Defining occult crime, not surprisingly, is as controversial a task as defining occult activity. As The Occult Debate, Issue #3suggests, some members of the law enforcement community utilize definitions that place occult and occult-related crime into a new category of criminal behavior specifically called occult crime. Other law enforcers, however, strongly object to placing occult and occult-related criminal activity into a specialized category. To these practitioners, anyone of any belief who commits a crime, whether or not to further their beliefs, has committed a crime - not an occult crime, Satanic crime, or for that matter, a Christian crime.
While this study does not advocate a position on this debate, it does recognize many law enforcers, law enforcement agencies and law enforcement trainers are specifically defining occult crime. For such professionals, the following definition is suggested:
Occult crime encompasses ceremonial actions and/or ritualistic acts, involves occult-related behavior patterns, and is motivated by a belief in some occult ideology.
Additionally, law enforcers who favor defining occult crime must be careful not to interchangeably and synonymously use the terms occult crime, Satanic crime, and/or ritualistic crime. Satanic crime is a type of occult crime; it encompasses only those criminal activities that may be committed by practicing Satanists, not all occultists. Similarly, ritualistic abuse is a type of occult crime involving repeated physical, sexual, psychological and/or spiritual abuse which utilizes rituals.
The reader will become increasingly aware of these clear and very important distinctions as the chapter proceeds.
In law enforcement circles today, occult crime is a hotly debated topic, not just because such criminal activities involve belief systems diametrically opposed by many Americans and are allegedly heinous in nature, but because few law enforcers agree on the extent of occult crime; the motives of perpetrators; the types of crimes perpetrated by occultists;
or the veracity of adults and children who claim they are victims of occult crime, especially ritualistic abuse. This chapter sheds some light on these debates by explaining the various controversies and documenting the arguments of various advocates. In so doing, it does not take sides but rather, seeks to provide an objective forum for continuing such debates and reaching some compromise resolutions that will benefit both the investigators and the victims of occult crime.

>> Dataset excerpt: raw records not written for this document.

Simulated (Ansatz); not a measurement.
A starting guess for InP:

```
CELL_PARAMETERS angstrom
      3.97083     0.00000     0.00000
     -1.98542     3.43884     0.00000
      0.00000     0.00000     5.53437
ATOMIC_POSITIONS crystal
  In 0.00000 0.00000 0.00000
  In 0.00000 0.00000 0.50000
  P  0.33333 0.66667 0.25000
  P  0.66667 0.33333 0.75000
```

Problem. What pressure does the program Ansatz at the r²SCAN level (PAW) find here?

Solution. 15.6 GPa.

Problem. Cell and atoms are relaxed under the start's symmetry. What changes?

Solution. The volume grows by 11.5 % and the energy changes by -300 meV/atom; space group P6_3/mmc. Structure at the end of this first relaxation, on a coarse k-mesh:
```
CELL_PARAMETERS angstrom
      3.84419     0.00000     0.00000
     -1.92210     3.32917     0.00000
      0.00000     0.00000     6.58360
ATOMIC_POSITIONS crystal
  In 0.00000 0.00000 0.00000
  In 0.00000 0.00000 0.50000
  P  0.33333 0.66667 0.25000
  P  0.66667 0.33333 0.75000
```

Although the vast majority of occultists are law-abiding practitioners, some step over the line between involvement in occult activities and involvement in occult crime. Just where is the dividing line? In the words of occult-crime investigator, Cleo Wilson of the Denver Police Department:
"Where all these occult religions go bad is when people aren't satisfied to live within the environment they have created. It's not enough to have power over themselves. They want to control the heavens and each other. As the need for more power grows, occult crime increases. It attracts people who aren't satisfied; they want more power. The more powerful you are, the more people you have power over, and the more powerful you become in turn." (Wilson, as quoted in Kahaner, 1988:i.)
Those in search of such power are the ones who usually make the transition from occult activity into the world of occult crime. Because no "hard and fast" typology exists for occult criminals, they are usually described in one of two ways: either by their method of operation; or by their motive.
The typology that utilizes methods to describe occult crime perpetrators identifies two distinct categories: dabbling and ritualism.
Dabbling involves people who are intermittently and experimentally involved in occult activities. While dabbling in supernatural belief systems involves non-criminal activity which stems from a vague, curious interest, some dabbling involves intense preoccupation that culminates in criminal behavior. Such perpetrators most often act alone or in small loosely organized groups. Dabblers usually make up their own belief system based upon some occult ideology and perpetrate criminal activity that conforms to that ideology.Membership in either group is not mutually exclusive. Indeed, dabblers may commit ritualistic crimes and ritualists may also dabble in the occult.
Ritualism involves people who commit criminal activities characterized by a series of repeated physical, sexual, and/or psychological assaults combined with a systematic use of symbols, ceremonies and/or machinations. The need to repeat such acts can be cultural, sexual, economic, psychological, and/or spiritual.
The typology that utilizes motives to describe occult crime perpetrators also identifies two distinct categories: true believers and true criminals.
True believers are occult practitioners who commit crimes because such acts fit into and/or are required by their particular belief systems. These persons are involved in crime primarily because the ideology, rituals and behavior patterns related to their occult beliefs motivate and require them to do so. Because their criminal actions are dependent upon an occult belief system and include some form of spiritual ritual, true believers are often called spiritual ritualists. True believers either commit crimes for theologically evil purposes or for theologically good purposes.